Sunday, February 21, 2010
We got about six inches of snow, but not much here now. We've had some mild weather the last few days. There's a few inches of snow left on the ground, and Susan insists it's good for skiing, but I'm waiting for another big snowfall to go out again. We put out taps and buckets to collect some maple syrup this week, just three taps, not too much, from the maple trees in the front yard. It's running like crazy, though. We have about ten gallons of it bottled. Mostly we put a pot of it on the wood stove and drink it as a mildly sweetened tea. The yearling apple trees have not been hit by any deer, not yet anyway. I'm thinking of grafting some shoots from the old tree in the front yard, and so I ordered root stock, Antonovka, from the Fedco Tree catalog online. They are an amazing company, one of the strengths of any resurgent local food movement here in the Northeast. Our old tree is so rotten I don't know if it'll last more than another season, but it still produces hundreds of incredibly tasty apples. Have no idea what variety, probably some heirloom. Bring on more winter. Usually, I'm cutting from the wood lot this time of year to make up for depleted reserves, but not this year. Plenty left.
Monday, February 15, 2010
Days are getting longer, but no snow in awhile. The big storms to our south have barely clipped us. Looks like tomorrow could change that. Went skating Sunday on Long Pond, taking advantage of the lack of snow cover. Michael is directly in the beam of sunlight in this photo, with the two girls off in the distance and Susan just skating out of the frame. Reminds me of the Jethro Tull song, "Skating away, on the thin ice of a new day..."

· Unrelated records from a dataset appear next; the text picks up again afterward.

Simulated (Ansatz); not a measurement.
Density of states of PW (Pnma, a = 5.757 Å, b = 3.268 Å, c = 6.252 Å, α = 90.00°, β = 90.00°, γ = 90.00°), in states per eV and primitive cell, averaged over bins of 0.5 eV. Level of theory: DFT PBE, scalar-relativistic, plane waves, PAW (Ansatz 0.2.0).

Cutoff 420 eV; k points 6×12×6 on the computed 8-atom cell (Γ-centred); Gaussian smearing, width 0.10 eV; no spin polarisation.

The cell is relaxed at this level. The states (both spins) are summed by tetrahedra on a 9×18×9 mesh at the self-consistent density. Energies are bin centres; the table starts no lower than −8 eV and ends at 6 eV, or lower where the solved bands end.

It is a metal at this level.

except this ice is about ten inches thick and the winter has reached that stage when it's not that new anymore. The ice is chopped up by all the snowmobiles tracking across the pond. We need a big storm to shake us out of the doldrums. Is this a metaphor for the country? It certainly seems like our politics are frozen in a dangerous downward spiral between the Supreme Court decision on corporate free speech rights, the Scott Brown victory and decisions by Patrick Kennedy and Evan Bayh to step away from the fray. Running for cover, or skating away on the thin ice of the day, and who can blame them. In tough times you do what's right for yourself and your family. There's a certain meme in the air that's saying it's too late to right this ship. Personally, I think we are yet to see it really start. Others will rise to the occasion to take their place. Keep your skates tied.
Monday, February 8, 2010
I only saw the first minute or so on YouTube, but it was enough to give me the willies. Watching Sarah Palin is like being back in 6th grade music class with Mrs. Holmberg. We always suspected she must be bald underneath the wig because her hair was always, every day without fail the same -- big, bouffant and artificial. It never slipped, but behind the facade and the grim smile, we knew she was living on the edge of madness. Our Sarah, this epitome of small town womanhood riding the grim smile of her Reaganesque certainties, will either take the train of faux populism that is the Tea Party movement to the limits, (see Peter Beinart's essay) or crash and burn in a bigger wreck than she has bargained for.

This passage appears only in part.